The enormity of the task facing those who chose to enclose large areas of a manor or parish through act of Parliament is hard to imagine. It was expensive, with the average cost of enclosures up to 1801 averaging slightly more than £1650.[4] Enclosure involved years of disruption. At Englefield in Berkshire the enclosure act was passed in 1809 but the award was not made until 1829. It was a gamble. The location, size, and quality of the new holding were unknown in advance and the outcome was essentially out of the control of the owner or farmer. The better farmer who had worked hard to improve the fertility of his land in the open fields faced the prospect of exchanging this improved land for land less well farmed.[5] According to William Mavor, the author of a report on the agriculture of Berkshire commissioned by the Board of Agriculture in 1809:

No real improvements can possibly take place, where the owner or occupier of the land is obliged to depend on the caprice of others, and where the awkwardness of ill nature of one bad neighbour may defeat the best intentions of a whole parish.[6]

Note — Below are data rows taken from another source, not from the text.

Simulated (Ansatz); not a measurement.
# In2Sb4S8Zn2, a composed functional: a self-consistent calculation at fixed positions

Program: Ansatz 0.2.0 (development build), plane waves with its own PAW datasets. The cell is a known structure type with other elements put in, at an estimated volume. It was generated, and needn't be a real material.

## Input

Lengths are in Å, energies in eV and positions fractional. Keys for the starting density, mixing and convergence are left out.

Once enclosed the farmer or the landowner had to ring fence his holding, had to partition it into manageable fields, had to make, for the first time, all decisions about what was to be grown and where, and had to manage his own farming calendar. A holding was no longer spread around all the arable fields to minimise risk of crop failure.[7] The owner generally had to negotiate new leases. He had to increase his vigilance in order to ensure that farms were not abused nor the soil exhausted. The new freedom over their own husbandry made it far more possible for farmers to over crop and under manure. So, why enclose? Why change a system that had survived for generations? The answer is complex. It was believed to make farming more efficient.[8] Gone was the time spent moving from one isolated strip to another in the large parish fields. Gone was the need to clear a crop off a field so it could be opened for common grazing. Gone were the problems of breeding and rearing animals as part of a common flock or herd. Decisions about cropping and the farming calendar could be made to suit the weather, the nature of an individual field, or even marketing conditions, and the farmers were free to adopt or devise new rotations. With greater efficiency went increased profitability. The landowner could expect higher rents from enclosed land.[9] He could introduce new terms and conditions in the renegotiated leases. Enclosure provided a chance to make major changes to a farming system. On heavy land this might be a decision to grass the holding and specialise in livestock production. On the light soils, such as the downs, sheep walk could be turned into arable and farmed using clovers and roots. Whether it met these expectations was debated by contemporaries and is still an understudied topic for historians.

Parliamentary enclosure in England

The use of acts of parliament to bring about enclosure occurred throughout England. Between the first enclosure act for Radipole, Dorset, in 1604 and the final act for land at Elmstone Hardwick, Gloucestershire, in 1914, 6.8 million acres, 20.9 per cent of all land in England, were enclosed using 5265 acts.[10] This figure masks the variation in importance of this form of enclosure in the country. In Oxfordshire 54.3 per cent of the county was enclosed by act of Parliament, while in Kent as little as 0.8 per cent was affected.[11] Spatially the movement was most pervasive in Oxfordshire, Cambridgeshire, the Midlands, Lincolnshire, and parts of Yorkshire and least significant along the Welsh border, in Devon and Cornwall and along the southeastern coast.[12] Chronologically most parliamentary enclosures fell into two periods, the fifteen years between 1765 and 1780 and during the years of the French Revolution and Napoleonic Wars between 1793 and 1815.[13]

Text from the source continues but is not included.